A Gentle Introduction to Sparse Matrices for Machine Learning
Matrices that contain mostly zero values are called sparse, distinct from matrices where most of the values are non-zero, called dense.
Large sparse matrices are common in general and especially in applied machine learning, such as in data that contains counts, data encodings that map categories to counts, and even in whole subfields of machine learning such as natural language processing.
It is computationally expensive to represent and work with sparse matrices as though they are dense, and much improvement in performance can be achieved by using representations and operations that specifically handle the matrix sparsity.
In this tutorial, you will discover sparse matrices, the issues they present, and how to work with them directly in Python.

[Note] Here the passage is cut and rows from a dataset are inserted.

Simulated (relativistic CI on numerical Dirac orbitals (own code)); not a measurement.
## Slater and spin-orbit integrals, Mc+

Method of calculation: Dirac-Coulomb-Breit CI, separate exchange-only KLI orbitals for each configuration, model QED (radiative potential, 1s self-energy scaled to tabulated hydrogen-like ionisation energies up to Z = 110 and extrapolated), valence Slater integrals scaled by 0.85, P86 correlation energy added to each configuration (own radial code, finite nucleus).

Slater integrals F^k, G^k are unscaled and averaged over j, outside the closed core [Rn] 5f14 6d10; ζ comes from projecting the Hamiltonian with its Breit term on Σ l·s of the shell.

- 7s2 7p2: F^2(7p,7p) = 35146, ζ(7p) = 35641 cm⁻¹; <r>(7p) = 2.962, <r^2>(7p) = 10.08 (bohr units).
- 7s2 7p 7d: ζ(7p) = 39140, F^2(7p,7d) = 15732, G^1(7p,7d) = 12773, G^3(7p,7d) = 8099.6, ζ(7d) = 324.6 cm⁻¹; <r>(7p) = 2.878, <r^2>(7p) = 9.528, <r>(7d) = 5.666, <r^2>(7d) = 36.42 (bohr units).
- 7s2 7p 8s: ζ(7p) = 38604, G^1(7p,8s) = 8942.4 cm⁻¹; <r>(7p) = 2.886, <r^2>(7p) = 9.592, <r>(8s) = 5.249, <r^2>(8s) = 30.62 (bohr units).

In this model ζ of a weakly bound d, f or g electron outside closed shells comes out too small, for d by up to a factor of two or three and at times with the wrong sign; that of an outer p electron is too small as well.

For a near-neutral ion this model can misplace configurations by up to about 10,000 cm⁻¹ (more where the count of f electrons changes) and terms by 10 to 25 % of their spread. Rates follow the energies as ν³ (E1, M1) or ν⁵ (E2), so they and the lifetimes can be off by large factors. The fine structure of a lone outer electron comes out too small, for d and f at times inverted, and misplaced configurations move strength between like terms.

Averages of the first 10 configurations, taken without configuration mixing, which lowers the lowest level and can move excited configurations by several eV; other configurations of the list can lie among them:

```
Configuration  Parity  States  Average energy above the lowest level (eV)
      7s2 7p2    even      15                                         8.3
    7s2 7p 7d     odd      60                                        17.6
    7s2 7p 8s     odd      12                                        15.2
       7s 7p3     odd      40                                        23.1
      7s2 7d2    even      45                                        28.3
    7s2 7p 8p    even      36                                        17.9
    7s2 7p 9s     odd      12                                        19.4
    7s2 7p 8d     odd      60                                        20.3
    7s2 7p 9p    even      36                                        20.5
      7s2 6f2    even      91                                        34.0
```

After completing this tutorial, you will know:
- That sparse matrices contain mostly zero values and are distinct from dense matrices.
- The myriad of areas where you are likely to encounter sparse matrices in data, data preparation, and sub-fields of machine learning.
- That there are many efficient ways to store and work with sparse matrices and SciPy provides implementations that you can use directly.
Let’s get started.
A Gentle Introduction to Sparse Matrices for Machine Learning
Photo by CAJC: in the Rockies , some rights reserved.
Tutorial Overview
This tutorial is divided into 5 parts; they are:
- Sparse Matrix
- Problems with Sparsity
- Sparse Matrices in Machine Learning
- Working with Sparse Matrices
- Sparse Matrices in Python
Need help with Linear Algebra for Machine Learning?
Take my free 7-day email crash course now (with sample code).
Click to sign-up and also get a free PDF Ebook version of the course.
Sparse Matrix
A sparse matrix is a matrix that is comprised of mostly zero values.
Sparse matrices are distinct from matrices with mostly non-zero values, which are referred to as dense matrices.
A matrix is sparse if many of its coefficients are zero. The interest in sparsity arises because its exploitation can lead to enormous computational savings and because many large matrix problems that occur in practice are sparse.
— Page 1, Direct Methods for Sparse Matrices , Second Edition, 2017.
The sparsity of a matrix can be quantified with a score, which is the number of zero values in the matrix divided by the total number of elements in the matrix.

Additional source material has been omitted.